Sunday, April 13, 2008

A Few More Grey Hairs, A Little Less Grey Matter

What is more likely to cause this article title to occur? Getting beat by a bunch of 10 year olds, or trying to direct a tournament with 200 kids? It depends on who the 10 year olds are or how crazy the tournament is. Today I think I would have preferred the 10 year olds feeding on my rating points. I guess these two things should have told me it was not going to be an easy day.

1. No tables set up in the playing room.

2. A substitute janitor who hasn't a clue.

What else could possibly happen? I guess Murphy is a scholastic tournament organizer.

We stagger the start times of the various sections. The top two sections with the slowest time controls start at 9:30. At 9:45 we start the Reserve Section, 10:00 Primary, 10:15 the two unrated Novice sections. In theory this system works well, and for the most part it does. As entries come into me, I focus on the ones for whichever section is due to start next. However today seemed to be one of those days where parents and kids kept changing their minds in terms of what section to play in, or I put someone in the wrong section. Putting a second grader in the K-1 is not a good thing. Then there are the no-shows and re-pairs on the floor to get everyone a game. Someone else makes all those changes, and then I have to decipher the notes on the pairing sheet. Sometimes I'm still trying to figure out the changes as I'm putting results in. In one case today a player was substituted, but no one told me until the second round had started and the sub couldn't find his name. Fortunately that was easy enough to fix since the original player was still listed. Just another thing to fix before round three.

In no particular order these are some of the fun things in the day of a scholastic chess tournament director.

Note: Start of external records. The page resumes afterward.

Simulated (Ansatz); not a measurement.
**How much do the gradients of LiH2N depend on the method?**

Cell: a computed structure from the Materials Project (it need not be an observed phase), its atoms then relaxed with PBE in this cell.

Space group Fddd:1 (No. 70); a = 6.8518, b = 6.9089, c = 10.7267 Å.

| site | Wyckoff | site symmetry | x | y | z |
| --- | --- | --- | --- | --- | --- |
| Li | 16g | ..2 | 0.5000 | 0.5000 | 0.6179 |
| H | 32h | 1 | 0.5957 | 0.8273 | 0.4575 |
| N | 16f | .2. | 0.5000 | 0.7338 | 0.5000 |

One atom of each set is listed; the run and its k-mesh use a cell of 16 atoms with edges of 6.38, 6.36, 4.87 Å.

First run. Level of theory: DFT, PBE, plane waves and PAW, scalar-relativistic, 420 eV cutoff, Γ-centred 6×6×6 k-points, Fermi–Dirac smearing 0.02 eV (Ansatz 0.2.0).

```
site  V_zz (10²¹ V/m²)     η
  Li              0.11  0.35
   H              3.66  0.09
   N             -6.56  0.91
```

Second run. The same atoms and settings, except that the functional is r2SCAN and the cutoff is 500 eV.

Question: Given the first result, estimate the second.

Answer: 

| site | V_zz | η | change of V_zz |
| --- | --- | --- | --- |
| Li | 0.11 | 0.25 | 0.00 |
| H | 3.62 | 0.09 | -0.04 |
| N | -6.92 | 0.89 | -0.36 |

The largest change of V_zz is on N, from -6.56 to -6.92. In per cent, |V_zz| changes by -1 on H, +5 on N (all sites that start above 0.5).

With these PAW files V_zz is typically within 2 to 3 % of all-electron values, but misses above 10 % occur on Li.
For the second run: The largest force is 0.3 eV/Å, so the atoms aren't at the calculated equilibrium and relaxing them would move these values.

Which square is the queen on? If it's on one square it's stalemate, if it's on the adjoining square the opponent's king has a move. Neither player is keeping score. Fortunately I was busy with computer stuff and did not have to get involved with that one. That's always a tough one to call. I hate those decisions. All one can do is listen carefully to what each player says and how they show what they think happened and rule accordingly. It was ruled a stalemate. At first the father of the kid with the queen was ticked off, but after hearing the TD's reasoning felt it was correct.

Two rounds later this same kid is seated at the table next to where I have my computer set up. The father tells his son to play slowly, and use more time. He pleads with him to use more then a minute. The time limit is Game/45. Before the round starts the kid and his opponent take every piece on the board, adjust and switch them around. Finally I tell the kids to stop changing the pieces around and to start playing. A few minutes later I look up and the kid is just moving instantly. He now has promoted two pawns to queens. He forced the opponent's king down the board using the two queens, and it looked like he would checkmate using the ladder mate. However they reached this position.

What I've noticed often with young kids is that they're great at doing the ladder mate until the king is covering the square that they want to put the next checking piece on. After 1...Qf7+, 2. Kc8 the natural move in the pattern would be 2...Qb8+, except that Kxb8 eliminates the mate. The inexperienced player does not see 2...Qc7#, or 2...Qe8#. Black hesitated at this point. He picks up his king, and then puts it back down. It seems he realized that he shouldn't be moving the king. He reaches for one of his queens but the opponent calls him on the touch move. Black tries to say he just reached for the king but didn't touch it. Having seen him pick up the king, I tell him he has to move the king. He moves the king and says "I got stalemate." Total time used by Black; 1 minute 35 seconds.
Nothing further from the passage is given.